Solving Upper Congruences: Step-by-Step Guide for x^{n}+a=mod(b)

[lokofer]

If a,b,n are integers..how could you solve:

$$x^{n}+a=mod(b)$$ n>0 and integer..

If possible please put an "step by step" example..i have managed to solve the linear congruence

$$ax=bmod(c)$$ but i don't know how to solve "upper" congruences..thanks.

 

[CRGreathouse]

I really don't know what you're asking. I presume the question you've already solved is $$ax\equiv b\pmod c$$ but I'm not sure what your first is. Depending on what you mean, you might be able to use reciprocity.

 

[lokofer]

i know how to solve for n=1 then i would like to know how to solve the special case y proposed...

- By the way...are not there "approximate" or numerical method to calculate the set of the solutions?..

 

[matt grime]

If you can solve for any x other than 1 (or 2) easily then you've just proven RSA easy to break. Come on, Jose, think for a second before posting a question: taking roots mod c is hard, and that's the whole point of RSA.

 

[lokofer]

- I don't know why is the "congruence" $$x^{n}=amod(b)$$ for n>1 in fact it's nothing but a Monomial..you could calculate all the roots of $$x^{n}-a=0$$ easily and from this find a solution...

 

[matt grime]

Then why don't you 'just do it'? You really ought to get straight in your mind what a function is, what an algorithm to find a value of said function is, and what you consider to be a reasonable cost for carrying out the algorithm, and then state what that is.

 

[HallsofIvy]

i know how to solve for n=1 then i would like to know how to solve the special case y proposed...

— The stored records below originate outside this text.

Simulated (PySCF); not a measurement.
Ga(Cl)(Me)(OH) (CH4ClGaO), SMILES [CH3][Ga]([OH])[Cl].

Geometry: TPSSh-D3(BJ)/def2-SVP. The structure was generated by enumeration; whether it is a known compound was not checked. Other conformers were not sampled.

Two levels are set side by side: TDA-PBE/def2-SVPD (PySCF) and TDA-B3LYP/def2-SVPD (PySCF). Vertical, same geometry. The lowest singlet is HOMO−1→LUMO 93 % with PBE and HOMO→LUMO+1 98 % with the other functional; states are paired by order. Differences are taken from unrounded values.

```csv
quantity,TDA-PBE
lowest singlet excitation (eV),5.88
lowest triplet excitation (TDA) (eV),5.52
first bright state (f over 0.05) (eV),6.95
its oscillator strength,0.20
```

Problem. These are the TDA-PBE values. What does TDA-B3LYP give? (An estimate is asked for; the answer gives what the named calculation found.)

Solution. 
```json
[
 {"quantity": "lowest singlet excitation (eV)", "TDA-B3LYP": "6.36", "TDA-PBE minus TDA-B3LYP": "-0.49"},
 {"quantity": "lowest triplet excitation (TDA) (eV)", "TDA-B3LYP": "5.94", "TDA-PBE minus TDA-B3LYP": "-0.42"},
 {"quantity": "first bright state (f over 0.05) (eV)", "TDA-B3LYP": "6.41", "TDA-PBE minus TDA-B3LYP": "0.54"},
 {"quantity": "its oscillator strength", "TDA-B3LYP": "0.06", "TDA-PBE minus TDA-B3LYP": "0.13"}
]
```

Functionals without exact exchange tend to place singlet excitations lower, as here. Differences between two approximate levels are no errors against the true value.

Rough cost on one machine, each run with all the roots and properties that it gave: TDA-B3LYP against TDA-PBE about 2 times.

- By the way...are not there "approximate" or numerical method to calculate the set of the solutions?..

What would be an "approximation" to an integer?

 

[lokofer]

-For example "Hallfosftivy"..a solution to the (general ) congruence:

$$f(x)=amod(x)$$ (for example) is the solution to the "equation" (non-linear) in the form:

$$[\frac{f(x)-a}{x}]-\frac{f(x)-a}{x}=0$$ or if we define the function:

$$<x>=x-[x]$$ where "[x] " is the floor function then:

$$<\frac{f(x)-a}{x}>=0$$ so from this you could calculate all the "roots" (integers) and solution to the initial congruence...

 

[matt grime]

Go on then. Do it. Show that it's better than a simple exhastive search through phi(c) options, (or c-1 if you don't know the factorization of c).